A variant of maximum sum subarray problem?

Question

This is related to the foillowing Q on Cross Validated https://stats.stackexchange.com/questions/483002/experimental-design-problem-with-goofy-constraints which I am trying to answer, but the optimization problem needs some other expertize which I hope to find here ... Very brief summary: There is a rectangular matrix $B$ with nonnegative numbers (some complications described below) and one want to find some rectangular subarray (not necessarily contiguous) with maximum sum, given an (approximate) size of the subarray. What are some effective algorithms? Please see the linked question for details and background (and, this is my interpretation of that question, I might have misunderstood something.)

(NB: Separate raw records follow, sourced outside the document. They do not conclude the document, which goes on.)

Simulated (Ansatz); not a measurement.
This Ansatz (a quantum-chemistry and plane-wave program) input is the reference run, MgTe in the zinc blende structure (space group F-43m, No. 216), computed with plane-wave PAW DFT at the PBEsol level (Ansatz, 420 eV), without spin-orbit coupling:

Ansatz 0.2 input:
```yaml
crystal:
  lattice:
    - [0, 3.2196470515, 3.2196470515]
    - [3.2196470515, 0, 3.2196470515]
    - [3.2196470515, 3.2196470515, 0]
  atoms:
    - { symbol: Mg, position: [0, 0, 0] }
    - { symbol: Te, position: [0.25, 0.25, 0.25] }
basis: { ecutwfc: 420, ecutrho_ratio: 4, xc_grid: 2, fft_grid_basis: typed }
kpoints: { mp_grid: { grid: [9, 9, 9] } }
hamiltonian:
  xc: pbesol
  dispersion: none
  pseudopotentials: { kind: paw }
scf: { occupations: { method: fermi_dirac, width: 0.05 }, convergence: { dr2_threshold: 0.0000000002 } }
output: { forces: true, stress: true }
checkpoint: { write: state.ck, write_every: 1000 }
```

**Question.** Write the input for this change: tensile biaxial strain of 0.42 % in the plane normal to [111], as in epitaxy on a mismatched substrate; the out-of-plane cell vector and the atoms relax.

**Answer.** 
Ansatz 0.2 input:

Complications: Some of the entries of $B$ might be undefined, and we know very little about the possible patterns of unefinedness. I have thought that maybe just replace the undefined entries with some large enough negative number, but not sure that is good enough. A solution without considering this complication woud be interesting, but even better some ideas about how handling the complication.

Answer 1

If all $B_{i,j}$ are known, you can solve the problem via integer linear programming as follows. Let binary decision variable $x_{i,j}$ indicate whether entry $(i,j)$ is selected, let binary decision variable $r_i$ indicate whether row $i$ is selected, and let binary decision variable $c_j$ indicate whether column $j$ is selected. The problem is to maximize $\sum_{i,j} B_{i,j} x_{i,j}$ subject to linear constraints: \begin{align} x_{i,j} &\le r_i &&\text{for all $i,j$}\\ x_{i,j} &\le c_j &&\text{for all $i,j$}\\ \sum_i r_i &= L \\ \sum_j c_j &= V \end{align} If some $B_{i,j}$ is unknown, you can fix $x_{i,j}=0$ or omit $x_{i,j}$ from the problem.